|Photo by Yi-Chun Wu|
|Ori Flomin, Antonio Ramos, Colleen Thomas|
Three New Old Stories
3 choreographers split the bill at DTW
By QUINN BATSON
A trio of choreographers each did their own thing in a shared evening at DTW, two choosing not to dance and one choosing to dance a lot.
Mina Nishimura presented Timmy's Idea, a spoken word trio in canon form with three completely different voices. Kai Kleinbird starts the piece minimally but interestingly and is fun to watch. Nishimura joins him next as a foot-dragging little-girl-voiced character, like a castrato hunchback of Notre Dame. Floanne Ankah sort of spoils the party as a brash, loud bruiser. The basic storyline goes everywhere, like a dream, but each of the three manages to deliver it word for word in their own distinctive voice and body.
|THREE AT DTW|
|Choreography by: Mina Nishimura, Ursula Eagly, Ori Flomin.|
Dancers: Mina Nishimura, Kai Kleinbird, Floanne Ankah
Ori Flomin, Antonio Ramos, Colleen Thomas.

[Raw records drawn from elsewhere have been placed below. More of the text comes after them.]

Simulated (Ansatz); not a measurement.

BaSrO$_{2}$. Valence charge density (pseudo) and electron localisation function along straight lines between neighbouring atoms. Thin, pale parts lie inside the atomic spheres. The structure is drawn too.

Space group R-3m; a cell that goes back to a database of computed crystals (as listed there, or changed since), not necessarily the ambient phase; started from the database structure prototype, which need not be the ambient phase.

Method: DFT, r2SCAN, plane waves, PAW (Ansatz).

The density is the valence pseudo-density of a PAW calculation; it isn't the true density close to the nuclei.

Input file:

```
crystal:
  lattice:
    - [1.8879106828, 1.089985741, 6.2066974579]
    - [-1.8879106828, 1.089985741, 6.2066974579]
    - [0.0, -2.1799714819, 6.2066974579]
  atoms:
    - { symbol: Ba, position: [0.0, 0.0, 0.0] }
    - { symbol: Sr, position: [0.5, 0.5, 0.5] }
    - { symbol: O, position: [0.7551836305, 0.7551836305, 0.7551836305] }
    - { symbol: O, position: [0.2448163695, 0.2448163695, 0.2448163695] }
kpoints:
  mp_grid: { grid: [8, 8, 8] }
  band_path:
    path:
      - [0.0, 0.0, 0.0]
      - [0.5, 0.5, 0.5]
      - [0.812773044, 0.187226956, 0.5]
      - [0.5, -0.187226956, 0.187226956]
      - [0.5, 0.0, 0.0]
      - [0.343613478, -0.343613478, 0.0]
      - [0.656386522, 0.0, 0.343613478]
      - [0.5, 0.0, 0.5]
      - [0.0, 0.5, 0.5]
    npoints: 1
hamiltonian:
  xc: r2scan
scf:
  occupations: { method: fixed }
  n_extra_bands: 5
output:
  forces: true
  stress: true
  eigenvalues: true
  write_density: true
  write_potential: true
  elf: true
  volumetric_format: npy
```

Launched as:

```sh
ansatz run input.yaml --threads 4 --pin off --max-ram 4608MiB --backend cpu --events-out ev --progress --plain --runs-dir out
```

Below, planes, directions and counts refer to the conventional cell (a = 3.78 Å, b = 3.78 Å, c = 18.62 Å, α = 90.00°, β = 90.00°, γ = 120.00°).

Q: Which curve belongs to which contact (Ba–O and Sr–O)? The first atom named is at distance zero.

Sound design by: James Lo.
Video installation for Toronto: Carlos Moore.
|Dance Theater Workshop|
October 8-10, 2009
Ursula Eagly seems to have moved past dancing and performing to play with the Buddhist concept of no expectations. Lamps, darkness and stillness are the main components of Fields of Ida, which apparently are described in Norse mythology as a post-apocalyptic place of destruction and regeneration.
Ori Flomin puts a lot into Toronto, a charming piece that evokes the feeling of childhood play and memories, inspired by newly discovered old home movies. The trio of Flomin, Antonio Ramos and Colleen Thomas dance convincingly as siblings or childhood friends, tumbling and playing like kids. After a fairly long introduction of pure movement, two sheets hung with a large gap between them split the home movies into two halves, a clever arrangement devised by Carlos Moore that leaves the middle free for dancers to enter and leave without being covered with home movie. Flomin uses this setup to maximum advantage, cutting bodies like a magician sawing a box and playing with the idea of emerging from the movies to dance recreations of them. Sound design by James Lo is subtle but effective, including the sound of a film projector, which in itself sends the listener back to the days of film projectors and the experience of watching home movies in small family groups. The piece is quite long, with plenty of physical dancing, but the overall feelings of playfulness and nostalgia are winning and consistent throughout.